When my alarm went off at 5:30 this morning, I briefly considered bailing out. This past
week month has been emotionally turbulent (cue exhaustion). I wasn't going to know a single person where I was going (cue anxiety). And I was going to have to watch everyone else run a 5k while I continue to be sidelined due to my injury (cue envy).
So, yeah, sleep sounded way more appealing in those first few moments. But I remembered that people - whether I knew them or not - were relying on me to be there. And this wasn't just any 5k, but one that I selected to volunteer for specifically because I really care about the cause.
Girls on the Run is a national non-profit organization that teaches girls from 8 to 10 years old how to find their inner strength. Over the period of 10 weeks, girls are coached to build confidence, learn teamwork, and set personal goals. Running is a major component of the program because it encourages them to build healthy habits at a critical point in their lives (research shows girls tend to start dropping out of sports beginning at age 11). The culminating event is a 5k race that is more celebratory than competitive.
I learned about the organization two years ago when I did the Perfect 10 women's race in New Jersey, and thought it would be cool to get involved... just never made time to do it. Through some prompting from my coach, I was reminded this was a group I wanted to volunteer with and started looking up information about the local chapter here in Florida. I had to go through a background check (important when you are volunteering with children), and was invited to volunteer for the race since the spring 10-week coaching season had already begun.
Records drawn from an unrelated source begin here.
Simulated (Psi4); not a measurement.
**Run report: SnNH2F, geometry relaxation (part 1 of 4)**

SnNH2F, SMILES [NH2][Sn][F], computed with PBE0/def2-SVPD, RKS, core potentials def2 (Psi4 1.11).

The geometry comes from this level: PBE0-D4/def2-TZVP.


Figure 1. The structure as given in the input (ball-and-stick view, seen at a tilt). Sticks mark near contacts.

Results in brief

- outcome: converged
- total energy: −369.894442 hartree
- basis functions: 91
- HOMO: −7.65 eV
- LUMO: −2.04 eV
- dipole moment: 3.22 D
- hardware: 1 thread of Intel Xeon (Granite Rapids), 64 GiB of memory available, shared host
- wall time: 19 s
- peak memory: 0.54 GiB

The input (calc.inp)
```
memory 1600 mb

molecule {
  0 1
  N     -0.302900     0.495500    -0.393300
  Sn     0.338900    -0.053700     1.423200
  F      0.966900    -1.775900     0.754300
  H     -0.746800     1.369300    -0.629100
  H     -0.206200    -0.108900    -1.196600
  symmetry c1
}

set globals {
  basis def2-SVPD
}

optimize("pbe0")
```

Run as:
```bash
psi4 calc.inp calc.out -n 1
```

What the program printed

I showed up for my volunteer shift today early enough to catch the sunrise behind Raymond James stadium:
|Not a great photo, I'm aware, but the only one I took for the day. Wouldn't be appropriate to take photos of children I don't know without their parents' permission.|
Before the race started, runners were able to visit the race village and get their hair spray painted and sparklefied (#madeupword), slap on some temporary tattoos, and take pictures in a photo booth. Umm.. why don't they do these things at adult races???! So fun!
When I wrapped up parking duties, the volunteer coordinator changed my role to course marshal. I'm so glad I actually got to see the race! These girls had so much support - some had parents running with them, some had their GOTR coaches by their side, and some even held hands with Team RWB. If you aren't familiar, Team RWB is a running group made up of badass military veterans. Usually, they can be spotted carrying American flags, and today they donned sparkley capes. Way to play, boys.
Oh, and don't forget the runners had support from people like me who clapped and cheered nonstop for 60ish minutes until the last runner crossed the finish line. My hands are kind of sore.
Can't wait to do it again in the fall.